Education is Labor, Right?
W.J. Astore
So, the Trump Administration wants to merge the Department of Education with Labor. What a surprise. According to Mick Mulvaney, the Director of the Office of Management and Budget, "They're [Education and Labor] doing the same thing. Trying to get people ready for the workforce, sometimes it's education, sometimes it's vocational training – but all doing the same thing, so why not put them in the same place?"
I saw this push for education as workforce development when I was a professor of history in Pennsylvania. Education was largely reduced to vocational training, in partnership with business and industry. My classes in history (including the social history of technology) were essentially "filler" classes, and indeed I had a student tell me he might see me again if he needed another "filler" class. I wasn't angry; I was amused at how perceptive and honest the student was.
Of course, America will always have the Ivy League. Education as training for a job won't really drive the curriculum at Yale or Harvard or Princeton. You can still get a decent liberal arts education in America, assuming you have money. But if you don't, it's off to "workforce training" for you.
When I was still teaching, I used to argue that my history classes were especially valuable to students at the college where I taught since they might be the only college-level course in history that they'd ever experience. I'd argue that plumbers and welders and nurses needed to know history too. Why? Because they're not just aspiring plumbers and welders and nurses -- they're American citizens, and the health of our democracy is based on a well-informed and broadly educated citizenry.

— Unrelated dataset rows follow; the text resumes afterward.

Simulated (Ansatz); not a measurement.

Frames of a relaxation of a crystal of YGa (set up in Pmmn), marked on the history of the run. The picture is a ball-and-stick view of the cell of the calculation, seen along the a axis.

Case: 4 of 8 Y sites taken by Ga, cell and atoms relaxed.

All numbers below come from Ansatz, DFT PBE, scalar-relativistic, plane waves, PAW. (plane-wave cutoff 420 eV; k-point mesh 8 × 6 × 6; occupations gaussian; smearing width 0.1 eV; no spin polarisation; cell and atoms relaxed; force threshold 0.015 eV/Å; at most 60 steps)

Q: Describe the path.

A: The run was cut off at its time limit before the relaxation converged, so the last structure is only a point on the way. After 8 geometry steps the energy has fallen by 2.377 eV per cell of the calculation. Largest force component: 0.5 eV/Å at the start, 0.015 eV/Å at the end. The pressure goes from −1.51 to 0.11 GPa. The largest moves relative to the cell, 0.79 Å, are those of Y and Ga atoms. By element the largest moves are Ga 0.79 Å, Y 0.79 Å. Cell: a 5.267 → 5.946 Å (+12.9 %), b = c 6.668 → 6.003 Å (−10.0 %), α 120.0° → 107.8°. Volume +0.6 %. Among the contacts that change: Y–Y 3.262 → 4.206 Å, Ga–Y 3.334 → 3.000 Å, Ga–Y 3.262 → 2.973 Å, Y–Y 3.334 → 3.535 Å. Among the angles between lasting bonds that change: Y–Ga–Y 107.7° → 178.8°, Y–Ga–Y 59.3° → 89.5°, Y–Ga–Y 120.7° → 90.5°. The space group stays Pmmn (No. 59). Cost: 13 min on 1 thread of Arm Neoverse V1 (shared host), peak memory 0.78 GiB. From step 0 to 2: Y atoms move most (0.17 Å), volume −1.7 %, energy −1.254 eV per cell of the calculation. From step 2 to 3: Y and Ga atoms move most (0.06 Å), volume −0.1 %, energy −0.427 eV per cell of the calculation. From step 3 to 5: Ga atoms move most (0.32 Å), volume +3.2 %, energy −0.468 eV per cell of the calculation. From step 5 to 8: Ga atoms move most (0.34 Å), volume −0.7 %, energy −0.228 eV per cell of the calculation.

The Trump Administration doesn't want such a citizenry. Their vision of education is not about creative and critical thinking, and it certainly isn't about challenging authority. Rather, it's about job training, workforce development, preparing people for a lifetime of labor -- and supine obedience.
Well, as our "stable genius" president said, "I love the poorly educated." Under this latest proposal, he's putting his "love" into practice.
An Addendum: When you treat education as a business, as administrators have been doing in higher ed, is it any surprise when education is reduced to a feeder and filler for labor, for business and industry, for the workforce? As a professor, I had plenty of experience with administrators who sold education as a commodity, who talked about students as "customers" and professors as "providers" of a product. One high-level administrator insisted that we professors meet our students "at their point of need." Another big push when I was a professor was on retention. Keep those students in college! If only to keep enrollment up and the tuition dollars flowing.
We have reduced education to a business and classes to commodities, so why not combine education with labor? It makes perfect sense ... and supports perfectly authoritarian rule.